Migrating SQL persisted Saga data

Leveraging 6th generation NServiceBus on a project with numerous sagas. Currently leveraging both SQL Transport and SQL Persistence.

Over time the refactoring of the system has ended up with 3 distinct types of order processing sagas that have been boiled down to storing the same two columns in the saga data (UserId and OrderId).

Question

  1. There’s no guidance I’ve seen saying that sharing the same saga persistence table isn’t ok. Simultaneously I’ve not seen where it’s exactly said to be kosher either :slight_smile:

  2. If #2 is ok, migrating is as simple as moving the SQL rows into the new combined shared saga state table, correct?

The main differences are:

  • The name and type of the CorrelationId column.
  • The shape of the data in the JSON-serialized field. The SagaId column is a Guid so that will never overlap, but if you got a message that mapped to the CorrelationId, and the JSON data contained there didn’t deserialize to the saga data type, it would blow up.
  • The fact that there’s a unique index on the CorrelationId column. You couldn’t have 2 different-typed sagas with the same value in the CorrelationId, which is really just another way to say my previosu bullet.

Is there a problem with keeping them separate? It’s better for performance and just logical separation.

If the saga classes OR saga data classes are different, you should keep them separate.

Didn’t see this was replied (spam filtered).
Basically when the three started they were implemented as transaction scripts so had customized logic in their implementation (don’t shoot me, I am here to clean things up). At this point they’re all identical logics using the same timeout messages and the identical method calls on the concrete classes performing the real logic. The differences are now fully encapsulated via polymorphic implementation. That’s really the source of the question.

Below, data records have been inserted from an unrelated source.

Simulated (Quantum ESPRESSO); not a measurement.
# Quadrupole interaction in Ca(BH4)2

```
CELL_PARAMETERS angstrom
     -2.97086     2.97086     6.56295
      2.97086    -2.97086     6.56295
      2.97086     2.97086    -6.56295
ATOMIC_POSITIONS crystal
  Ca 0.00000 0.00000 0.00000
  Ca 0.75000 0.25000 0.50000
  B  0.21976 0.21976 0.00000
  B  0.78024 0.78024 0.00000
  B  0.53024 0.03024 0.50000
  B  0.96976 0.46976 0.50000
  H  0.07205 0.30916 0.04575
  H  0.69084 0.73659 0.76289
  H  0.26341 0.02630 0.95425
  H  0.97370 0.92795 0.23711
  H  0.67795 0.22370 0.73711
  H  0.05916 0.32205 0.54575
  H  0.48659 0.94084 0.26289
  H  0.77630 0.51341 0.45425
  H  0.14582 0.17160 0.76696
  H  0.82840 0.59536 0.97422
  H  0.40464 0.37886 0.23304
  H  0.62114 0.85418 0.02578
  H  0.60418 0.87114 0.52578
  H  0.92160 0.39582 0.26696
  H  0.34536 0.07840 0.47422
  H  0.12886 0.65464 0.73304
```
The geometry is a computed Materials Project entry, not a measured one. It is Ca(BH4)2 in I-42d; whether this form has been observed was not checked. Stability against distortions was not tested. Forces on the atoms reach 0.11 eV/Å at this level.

Some quick confirmation actually shows that doing this results in each saga type getting called for the single timeout message (which actually makes a whole lot of sense now that we think about it…each saga technically maps to the data). Was interesting to see but a total “yeah…this is cogent behavior” moment. So learning point was partial migrations are no no-do it all or leave it be, which is essentially your point.